This is a continuation of a series of essays I wrote concerning the global shift away from the US Dollar as reserve currency. If you missed those essays, a brief recap of the items listed were:

1)   China and Russia dropping the US Dollar for trade

2)   China ramping up trade with Brazil

3)   Saudi Arabia moving to strengthen trade with China and Russia

4)   China, Russia, Brazil, India, and now South Africa are moving to trade more in their own currencies (not the US Dollar)

5)   Singapore (major financial center in Asia) starting to trade yuan

 

All of these items are real and documented. And the pace of the move away from the Dollar as reserve currency is not slowing.

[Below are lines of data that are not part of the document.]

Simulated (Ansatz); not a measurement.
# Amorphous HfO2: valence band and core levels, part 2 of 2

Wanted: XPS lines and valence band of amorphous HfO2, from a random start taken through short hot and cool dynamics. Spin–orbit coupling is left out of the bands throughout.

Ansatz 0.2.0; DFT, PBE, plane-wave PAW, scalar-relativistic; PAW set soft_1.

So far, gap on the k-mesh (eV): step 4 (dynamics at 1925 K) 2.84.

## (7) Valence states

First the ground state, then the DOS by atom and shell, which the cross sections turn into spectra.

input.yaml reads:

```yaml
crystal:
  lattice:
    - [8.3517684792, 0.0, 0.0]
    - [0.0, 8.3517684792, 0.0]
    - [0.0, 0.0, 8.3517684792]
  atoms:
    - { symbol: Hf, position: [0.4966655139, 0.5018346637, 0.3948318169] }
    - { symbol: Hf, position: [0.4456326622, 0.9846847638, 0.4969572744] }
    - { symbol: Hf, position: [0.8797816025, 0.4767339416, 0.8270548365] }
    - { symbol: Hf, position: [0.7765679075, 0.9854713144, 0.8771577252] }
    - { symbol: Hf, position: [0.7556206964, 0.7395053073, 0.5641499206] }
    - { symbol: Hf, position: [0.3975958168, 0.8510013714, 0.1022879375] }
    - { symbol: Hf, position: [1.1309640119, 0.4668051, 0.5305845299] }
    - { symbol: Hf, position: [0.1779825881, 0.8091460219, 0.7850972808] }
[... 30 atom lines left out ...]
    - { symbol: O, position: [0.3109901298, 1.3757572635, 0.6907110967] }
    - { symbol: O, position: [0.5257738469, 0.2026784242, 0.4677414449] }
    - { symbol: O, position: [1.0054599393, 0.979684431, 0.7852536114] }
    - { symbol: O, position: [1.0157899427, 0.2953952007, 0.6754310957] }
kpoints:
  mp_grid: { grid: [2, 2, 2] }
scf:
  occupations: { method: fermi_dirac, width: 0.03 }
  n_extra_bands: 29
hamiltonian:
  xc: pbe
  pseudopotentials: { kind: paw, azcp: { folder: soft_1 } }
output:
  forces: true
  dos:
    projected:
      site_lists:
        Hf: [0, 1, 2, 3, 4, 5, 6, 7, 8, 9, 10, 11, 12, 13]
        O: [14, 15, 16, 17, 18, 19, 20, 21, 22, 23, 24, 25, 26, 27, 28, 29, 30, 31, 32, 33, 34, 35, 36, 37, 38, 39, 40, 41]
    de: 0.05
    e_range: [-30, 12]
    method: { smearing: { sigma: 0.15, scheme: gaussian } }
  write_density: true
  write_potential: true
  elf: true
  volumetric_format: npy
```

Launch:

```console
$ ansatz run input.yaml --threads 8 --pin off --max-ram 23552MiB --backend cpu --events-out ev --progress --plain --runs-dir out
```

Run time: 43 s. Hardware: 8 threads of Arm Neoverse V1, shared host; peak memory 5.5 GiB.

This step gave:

Indeed, it was just revealed that ASEAN+3 countries (Brunei, Cambodia, Indonesia, Laos, Malaysia, Myanmar, the Philippines, Singapore, Thailand, Vietnam, China, Japan, and South Korea) are researching the prospect of a “common currency” similar to the Euro.

The significance of this development cannot be overstated. The primary question those who do not believe the US Dollar could lose its reserve currency status ask is: what will be the replacement?

For certain there is no one currency that could fit the bill. The Chinese yuan could not do it as China is not ready and in fact ready to suffer a housing and banking collapse. Russia’s economy is a disaster aside from a few key areas (Moscow, St Petersburg, etc), the Euro in its current form won’t even exist in a few years, and Japan is both an ecological and financial disaster (they’ve just announced a 1 QUADRILLION stimulus plan.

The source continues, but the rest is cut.